Camp Amalinda is perhaps most famous for offering Elephant back safaris. Another adventurous highlight is tracking Black and White Rhino on foot in the adjacent Whovi Game Park. Traditional game-drives and horse riding in the park is also available. Around Camp Amalinda, guests can enjoy fabulous bird watching - the Matobo Hills are home to the greatest variety and density of raptors anywhere in the world.
Camp Amalinda guests can also participate in a guided tour of some of the ancient rock-art sites in the Matobo Hills, a reminder of the Bushman (San people), southern Africa's earliest human inhabitants, and the first of many to be drawn to the power of the Matobo Hills.

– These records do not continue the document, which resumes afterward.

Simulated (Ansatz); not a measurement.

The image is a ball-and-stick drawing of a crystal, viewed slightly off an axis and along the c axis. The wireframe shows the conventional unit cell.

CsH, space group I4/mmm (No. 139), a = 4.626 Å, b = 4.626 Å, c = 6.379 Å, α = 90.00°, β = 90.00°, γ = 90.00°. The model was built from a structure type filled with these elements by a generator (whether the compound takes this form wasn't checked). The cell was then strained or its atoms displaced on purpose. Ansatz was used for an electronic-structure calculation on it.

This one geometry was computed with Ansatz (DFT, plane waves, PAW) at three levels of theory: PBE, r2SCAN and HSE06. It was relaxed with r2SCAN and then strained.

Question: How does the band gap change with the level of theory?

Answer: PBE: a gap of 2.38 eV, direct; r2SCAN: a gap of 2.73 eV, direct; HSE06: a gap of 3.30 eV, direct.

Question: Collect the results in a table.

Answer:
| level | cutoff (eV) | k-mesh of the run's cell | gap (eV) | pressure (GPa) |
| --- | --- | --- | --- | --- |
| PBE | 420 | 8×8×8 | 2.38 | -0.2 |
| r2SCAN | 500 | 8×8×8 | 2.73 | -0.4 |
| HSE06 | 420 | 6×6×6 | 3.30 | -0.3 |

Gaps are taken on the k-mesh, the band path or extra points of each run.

Cecil Rhodes, the driving force behind Britain's colonial ambitions in Africa (as well as founder of De Beers and the Rhodes Scholarship), was also drawn by the spirituality of the Matobo Hills, and visitors can marvel at the vistas from his grave at 'World's View' (or Malindidzimu 'the Place of Spirits' to the Ndebele people).
Contemporary Ndebele people also consider the Matobo Hills a very sacred place, and continue to hold important religious ceremonies in the area. Guests are offered the opportunity to meet some of the Ndebele villagers who live in the vicinity of the camp, and an overnight stay at a traditional African village can even be arranged during their Zimbabwe vacation.